Provider-bound mixed-precision refinement helpers are now surfaced explicitly too:
`lu_solve_mixed(...)`, `sylvester_solve_mixed(...)`, and `lyapunov_solve_mixed(...)` return typed
Python result objects carrying both the solved array and `refinement_iterations`. Those rows
require a source build with `magma-system` and intentionally admit only the truthful mixed-
provider dtypes (`float64` / `complex128`).

Repeated pairwise cosine, matrix-function, and Sylvester/Lyapunov workloads now also expose
reusable Python workspace objects (`PairwiseCosineWorkspace`, `MatrixFunctionWorkspace`,
`SylvesterWorkspace`) through the existing public APIs via `workspace=`. Schur decomposition now
follows the same explicit reuse contract: `schur_compute(...)` accepts `out=SchurResult(...)` for
caller-provided result buffers and `workspace=SchurWorkspace(...)` for repeated workloads.
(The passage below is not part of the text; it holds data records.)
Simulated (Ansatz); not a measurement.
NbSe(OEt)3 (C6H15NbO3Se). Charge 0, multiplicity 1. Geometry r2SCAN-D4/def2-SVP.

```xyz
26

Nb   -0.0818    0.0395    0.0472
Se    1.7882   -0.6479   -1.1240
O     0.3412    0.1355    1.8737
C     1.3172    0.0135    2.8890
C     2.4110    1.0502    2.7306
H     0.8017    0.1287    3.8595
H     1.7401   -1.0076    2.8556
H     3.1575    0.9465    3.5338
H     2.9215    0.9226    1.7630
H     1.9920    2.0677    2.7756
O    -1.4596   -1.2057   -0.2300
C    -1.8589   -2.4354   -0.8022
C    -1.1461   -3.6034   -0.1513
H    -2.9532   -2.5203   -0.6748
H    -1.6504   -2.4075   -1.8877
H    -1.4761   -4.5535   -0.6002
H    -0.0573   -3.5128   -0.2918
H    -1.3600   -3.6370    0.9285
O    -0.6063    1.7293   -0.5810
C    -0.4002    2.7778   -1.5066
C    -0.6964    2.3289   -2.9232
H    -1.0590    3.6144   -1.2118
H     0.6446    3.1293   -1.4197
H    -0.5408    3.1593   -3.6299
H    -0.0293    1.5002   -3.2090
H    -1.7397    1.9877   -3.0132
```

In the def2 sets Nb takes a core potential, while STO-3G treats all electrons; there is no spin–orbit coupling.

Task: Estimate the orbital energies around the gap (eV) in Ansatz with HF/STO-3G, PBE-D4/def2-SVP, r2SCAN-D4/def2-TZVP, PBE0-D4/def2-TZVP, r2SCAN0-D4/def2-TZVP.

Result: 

Optional provider/backend/Arrow support on the Python side is a source-build workflow using the
same Cargo feature names as the Rust facade (`openblas-system`, `openblas-static`,
`netlib-system`, `netlib-static`, `magma-system`, `accelerator-rayon`, `accelerator-wgpu`,
`arrow`). Inspect the installed Python extension with `pynabled.build_features()`. For build
instructions and host/toolchain requirements, see [BUILD.md](BUILD.md).

To publish **pynabled** wheels to PyPI (tags, CI, TestPyPI), see [docs/PYPI_PUBLISH.md](docs/PYPI_PUBLISH.md).

## Namespaced API

1. `nabled::core`: shared errors, validation, and prelude exports.
2. `nabled::linalg`: linear algebra and decomposition modules.
3. `nabled::ml`: ML-oriented numerical routines.

## Features

1. `blas`: enables `ndarray/blas` across participating workspace crates.
2. `openblas-system`: enables provider-backed LAPACK paths via system OpenBLAS.
3. `openblas-static`: enables provider-backed LAPACK paths via statically linked OpenBLAS.
4. `netlib-system`: enables provider-backed LAPACK paths via system Netlib LAPACK.
5. `netlib-static`: enables provider-backed LAPACK paths via statically linked Netlib LAPACK.
6. `magma-system`: enables NVIDIA MAGMA provider-backed decomposition paths.
7. `accelerator-rayon`: enables selected parallel CPU kernels.
8. `accelerator-wgpu`: enables WGPU-backed dense/vector/tensor kernel paths (`f32` native, `f64` native when `SHADER_F64` is available).
9. `arrow`: enables facade-only Arrow/ndarray interop adapters backed by `ndarrow`.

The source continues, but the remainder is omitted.